Everyone knows the story of the Space Race. Deadlocked on Earth by the tense standoff of the Cold War, the Soviet Union and the United States battled for supremacy beyond the atmosphere, staking resources, time, and national pride on attempts to achieve various space travel milestones.
The Soviets launched the first satellite, the Americans won the sprint to the moon, and astronauts and cosmonauts kept trading victories for a couple of decades, until their home countries shifted priorities. The whole chapter now stands as a half-inspiring, half-ludicrous testament to the driving power of one-on-one competition.
But what if someone in a country far from the conflict became determined to make their own way to the moon? What if a man from Japan had been part of the Space Race?
During a museum residency at the Akiyoshidai International Art Village, artist Jorge Mañes Rubio asked himself that question. He quickly decided to answer it in the best way he knows how—by inventing a world in which it had happened.
Rubio created a character named Akitoshi Fujiyama, a Cold War era engineer who, while practicing his swing at the local golf course, stumbles upon a turquoise moon rock that possesses "outstanding properties." Before reporting his discovery to the authorities, Akitoshi breaks off a piece of the rock for himself—a decision that launches him on a lifelong quest, affecting his family, his country, and, potentially, the entire planet. "It was romantic, the idea of one person trying to step into this race all by himself," Rubio says.
Rubio is a sort of sociohistorical alchemist. When he travels, he absorbs what he sees and hears, and uses it as raw material to "reimagine what could be instead," he says. While bicycling and driving around Yamaguchi Prefecture, he was struck by the diverse landscapes—golf courses, rice paddies, and limestone quarries—all of which conferred a sense of remoteness. "It really looks like another planet—like if you are on Mars or the moon," he says.
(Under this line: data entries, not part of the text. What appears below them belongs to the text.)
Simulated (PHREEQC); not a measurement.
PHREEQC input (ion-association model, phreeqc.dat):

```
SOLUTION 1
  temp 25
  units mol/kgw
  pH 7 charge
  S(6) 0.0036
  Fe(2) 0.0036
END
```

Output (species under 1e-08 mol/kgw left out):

Rubio wrote Akitoshi's story down—you can read it here—but the real magic happens thanks to a series of carefully created artifacts. Rubio, who originally trained as a product designer, uses a similarly alchemical process to make these objects, enlisting both local materials and local people. Friends from the town's auto body shop created a chassis for the spaceship, and the women of a nearby village donated their embroidery skills, and their old kimonos, to make the patches on Akitoshi's flight jacket. UBE Industries, the largest manufacturing company in Japan, provided Rubio with most of his building materials—and, after being on the receiving end of much cajoling, let him explore their limestone quarry, where he found his "meteorite."
"I’m interested in giving these objects something intangible—something that you can’t really touch, but lets you feel that they’re special," says Rubio. Carefully displayed among period-appropriate moon maps and lunar land deeds, these artifacts engender such a strong sense of history that many of the exhibit's patrons thought Rubio had not created Akitoshi's story, but unearthed it.
"Even my friends asked me, “how did you manage to get ahold of a three-kilo meteorite?” he says. "I’m interested in giving these objects something intangible—something that you can’t really touch, but lets you feel that they’re special."
Rubio hopes that, by creating these alternate pasts and presents, he will make people think about potential futures. In keeping with the spirit of his time and place, the character Akitoshi hopes to go to the moon not for exploration's sake, but to get rich quick off of lunar minerals. "In a few years," Rubio says, "we’ll probably go back to the moon again, and it probably won’t be countries fighting to get there early, but it will be companies that will actually start digging. I thought this story could, in a way, start conversations about that."
Consider it long enough, and the story seems less fantastical than realistic—which is Rubio's main goal. "I think that’s really when the magic happens, you know?" he says. "When you get a bit lost and you don’t really know what’s true and what’s not, and what belongs to this world and what belongs to the artist’s imagination."